Ryuuou no Oshigoto! volume 14 read:

This was a good book.  There were many Ai Hinatsuru moments, including a date, a piggy-back ride, and a match with Yaichi, all proving how great Ai was.  Perhaps most importantly for my purposes, Ai says outright that she would have loved Yaichi even without Shogi, which is what I believed would happen in '100 Waifus.'  There Christopher doesn't play a single Shogi match with Ai but she still loves him just as much all the same.  It is now official canon that her feelings really wouldn't change, so the stance I took in the book is vindicated.

Though this book was mostly about Ai, unfortunately it still included Ginko, the annoying roadblock to Ai's happiness.  Due to some mysterious malady, she's taken a leave of absence from both shogi and Yaichi and holed up in some mountain villa.  But of course, that doesn't mean she's dumped Yaichi.  Nope, she just leaves him hanging without any indication of when or if she'll be back.  I think the author is being ludicrously annoying by not spelling out the nature of her illness.  Until Shirow does that, no one can judge the logic behind Ginko's decisions or predict how the future might play out.

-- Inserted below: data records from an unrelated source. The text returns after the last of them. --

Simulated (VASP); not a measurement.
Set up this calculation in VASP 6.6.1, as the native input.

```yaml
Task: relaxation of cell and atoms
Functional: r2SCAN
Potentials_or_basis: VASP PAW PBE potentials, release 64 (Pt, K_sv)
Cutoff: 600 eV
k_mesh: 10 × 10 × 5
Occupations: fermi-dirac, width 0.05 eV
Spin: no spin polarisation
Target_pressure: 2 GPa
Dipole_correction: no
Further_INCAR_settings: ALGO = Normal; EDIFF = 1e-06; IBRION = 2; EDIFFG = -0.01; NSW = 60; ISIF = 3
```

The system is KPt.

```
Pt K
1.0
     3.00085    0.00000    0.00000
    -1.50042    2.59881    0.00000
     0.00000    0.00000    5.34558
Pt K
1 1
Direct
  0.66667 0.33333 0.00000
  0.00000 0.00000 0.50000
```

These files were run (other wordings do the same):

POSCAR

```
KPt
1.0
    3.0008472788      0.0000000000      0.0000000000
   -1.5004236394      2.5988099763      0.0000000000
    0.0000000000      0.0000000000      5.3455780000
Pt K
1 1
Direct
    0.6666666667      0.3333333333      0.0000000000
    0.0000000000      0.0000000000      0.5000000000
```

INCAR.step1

Though it would be extremely convenient for Ginko to be killed off out of the blue like this, so that Yaichi can hook up with Ai after all, no author would do such a radical thing.  To choose one ship, only to sink it and start a new one by force of arms?  That kind of boldness in authorship doesn't exist anywhere.  Not even Bakemonogatari is willing to do something that absurd.  Which means whatever affliction Ginko has, she'll recover by the next volume and all this nonsense drama will go away like it never happened.

Ai moving out of Yaichi's house and severing ties with him is the only reasonable decision to make as the spurned woman.  Since she can't seriously stay in the same apartment as someone making love to his girlfriend a door over or whatever.  It's too humiliating to stay around someone who doesn't value you and be reminded of this on a daily basis as he interacts with his chosen one.  Furthermore, it's hard to say Yaichi has actually helped her learn shogi at all recently.  It's not like they ever play together or discuss any strategies together.  He's always busy playing his matches while she's busy playing hers, going to school, doing the chores, etc.  Since there's no benefit but there's this constant cost of being reminded you're not the one he loves what else can she do but leave?

Basically the fundamental premise of this series -- the Ryuuou takes on two grade-school apprentices, both named Ai, and develops them into the next generation of great shogi players -- was ruined the moment he confessed to Ginko.  The moment he did that neither Ai could be around him anymore.  On the one hand, anything he did with them would be cheating on Ginko, and on the other hand, anything he does with Ginko but not them will make them feel inferior, worthless, neglected and tossed aside.  The sincerity of treating his apprentices equally and with their best interests in mind was lost.  By getting a girlfriend it's clear, in actions if not words, that he'd actually rather they get out of his hair so he can spend more time playing with his girlfriend.  He even proposed to Ginko and started discussing kids.  Does this sound like an atmosphere two apprentices can coexist with?  Him, Ginko, Ginko's two kids and these two outsiders all living under the same roof?  It's absurd.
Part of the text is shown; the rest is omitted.